Puglia towns and cities: complete guide from Dauni hills to Salento
09 giugno 2026·5 min di lettura
Puglia has experienced Italy's fastest tourism growth over the past twenty years. Credit goes partly to Alberobello's trulli, partly to Lecce's baroque architecture, partly to Salento's beaches, but mostly to a landscape unlike anywhere else in Italy: flat, luminous, white with limestone, fragrant with olive groves.
Puglia's villages have strikingly different characters. Alberobello is a UNESCO site with cone-roofed stone houses found nowhere else on earth. Lecce is a baroque city built entirely from local stone that carves like wood and turns golden at sunset. Ostuni is a white city perched on three hills overlooking the sea. Polignano a Mare is a medieval village clinging to cliffs above the Adriatic.
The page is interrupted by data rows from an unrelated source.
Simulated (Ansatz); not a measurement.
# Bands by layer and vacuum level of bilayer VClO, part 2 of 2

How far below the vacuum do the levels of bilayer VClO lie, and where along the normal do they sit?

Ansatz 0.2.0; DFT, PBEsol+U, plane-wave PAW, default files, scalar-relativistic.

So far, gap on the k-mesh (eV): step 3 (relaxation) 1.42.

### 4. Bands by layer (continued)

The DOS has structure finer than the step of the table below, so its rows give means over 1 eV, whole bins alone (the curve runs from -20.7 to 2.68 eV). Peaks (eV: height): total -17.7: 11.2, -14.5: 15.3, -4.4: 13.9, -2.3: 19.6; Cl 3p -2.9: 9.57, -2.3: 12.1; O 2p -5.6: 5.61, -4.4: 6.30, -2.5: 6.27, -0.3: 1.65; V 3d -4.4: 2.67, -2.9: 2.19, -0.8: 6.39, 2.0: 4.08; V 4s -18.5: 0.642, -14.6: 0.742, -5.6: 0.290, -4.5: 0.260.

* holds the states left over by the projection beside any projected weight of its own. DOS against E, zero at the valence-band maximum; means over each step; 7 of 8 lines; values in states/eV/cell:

Alberobello is Puglia's most recognisable village worldwide. The trulli, limestone dwellings with conical roofs built without mortar, became a UNESCO World Heritage site in 1996. Their practical origin was fiscal: built without lime, they could be dismantled quickly to avoid taxes on permanent settlements.
The historic centre divides into two quarters: Monti, containing over a thousand trulli, and Aia Piccola, quieter and more authentic. The Trullo Sovrano is the only two-storey example, topped with a fourteen-metre dome. The Church of Sant'Antonio da Padova is itself a trullo shaped as a Greek cross.
The Itria Valley around Alberobello holds other villages worth visiting: Locorotondo with its white houses arranged in circles on the hillside, Cisternino with butcher shops where you eat grilled meat directly from the counter, Martina Franca with its baroque historic centre.
Ostuni rises on three hills eighteen kilometres from the sea. White houses, whitewashed annually in a centuries-old tradition, form a maze of alleyways and staircases visible from dozens of kilometres away. The Cathedral of Santa Maria Assunta, with its Gothic-Renaissance facade, dominates the village's highest point.
Ostuni is also a seaside destination: the coast below has white sandy beaches and crystal waters, including Torre Guaceto, a protected marine and terrestrial area.
Lecce is built entirely from lecce stone, a soft honey-coloured limestone carved with chisel precision impossible with other materials. The result is a baroque city of extraordinary decorative richness: facades adorned with cherubs, garlands, scrolls, cartouches, fantastical creatures.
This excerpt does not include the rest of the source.